Docker is a platform for building, shipping, and running applications in containers. A container packages an application with all its dependencies (runtime, libraries, system tools) into a standardized unit that runs consistently across any environment - developer laptop, CI server, or production cloud.

How It Works

A Dockerfile defines the container image: the base operating system, installed packages, application code, and startup command. Building the Dockerfile produces an image - an immutable snapshot of the application and its dependencies. Running an image creates a container - an isolated process with its own filesystem, network, and resources.
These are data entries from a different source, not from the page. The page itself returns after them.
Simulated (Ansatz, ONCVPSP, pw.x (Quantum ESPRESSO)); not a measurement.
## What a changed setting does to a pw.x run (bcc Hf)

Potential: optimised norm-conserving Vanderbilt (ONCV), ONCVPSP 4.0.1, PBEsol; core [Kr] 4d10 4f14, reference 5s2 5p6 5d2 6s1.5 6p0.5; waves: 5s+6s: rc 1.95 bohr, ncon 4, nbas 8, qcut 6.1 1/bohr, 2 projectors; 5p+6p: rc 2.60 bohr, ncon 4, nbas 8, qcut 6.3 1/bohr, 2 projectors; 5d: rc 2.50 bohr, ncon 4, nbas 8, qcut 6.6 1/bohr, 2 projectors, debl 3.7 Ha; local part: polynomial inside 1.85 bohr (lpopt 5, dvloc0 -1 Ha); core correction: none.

Images are stored in container registries (Amazon ECR, Docker Hub) and pulled by orchestrators (ECS, EKS) to run containers across clusters.

Why It Matters

Containers solve the “works on my machine” problem. The same container image runs identically in development, staging, and production. For AI workloads, this is critical: ML models depend on specific library versions (PyTorch, TensorFlow, CUDA), and version mismatches between training and inference environments cause subtle, hard-to-debug failures. Containers guarantee environment consistency.

AI Workload Containers

Inference containers package the model, serving framework (FastAPI, TorchServe, Triton), and dependencies. Keep images small (multi-stage builds, slim base images) to reduce cold start time and storage costs.

Training containers package training code and dependencies. They are typically larger (include training libraries, GPU drivers) and run as batch jobs on ECS or SageMaker.

Pipeline step containers package individual processing steps (text extraction, embedding generation, post-processing). Each step is a container, enabling independent scaling and language-agnostic pipelines.

Practical Guidance

Use multi-stage builds to keep production images small. Pin dependency versions explicitly (no latest tags). Use ECR for private image storage with vulnerability scanning. Minimize the number of layers and cache frequently. Run containers as non-root users for security. For GPU workloads, use NVIDIA’s CUDA base images and ensure the host has the matching GPU drivers.

Treat containers as immutable. Configuration should come from environment variables or mounted config maps, not baked into the image. This enables the same image to run across environments with different settings.

Sources

  • Merkel, D. (2014). Docker: Lightweight Linux containers for consistent development and deployment. Linux Journal, 239. (Original Docker paper; container image layering, copy-on-write filesystem, and the Dockerfile build process.)
  • Felter, W., Ferreira, A., Rajamony, R., & Rubio, J. (2015). An updated performance comparison of virtual machines and Linux containers. 2015 IEEE International Symposium on Performance Analysis of Systems and Software (ISPASS), 171–172. (Performance comparison showing containers add minimal overhead versus VMs; justification for containers in AI inference workloads.)
  • Boettiger, C. (2015). An introduction to Docker for reproducible research. ACM SIGOPS Operating Systems Review, 49(1), 71–79. (Containers for scientific reproducibility; directly applicable to reproducible ML training environments.)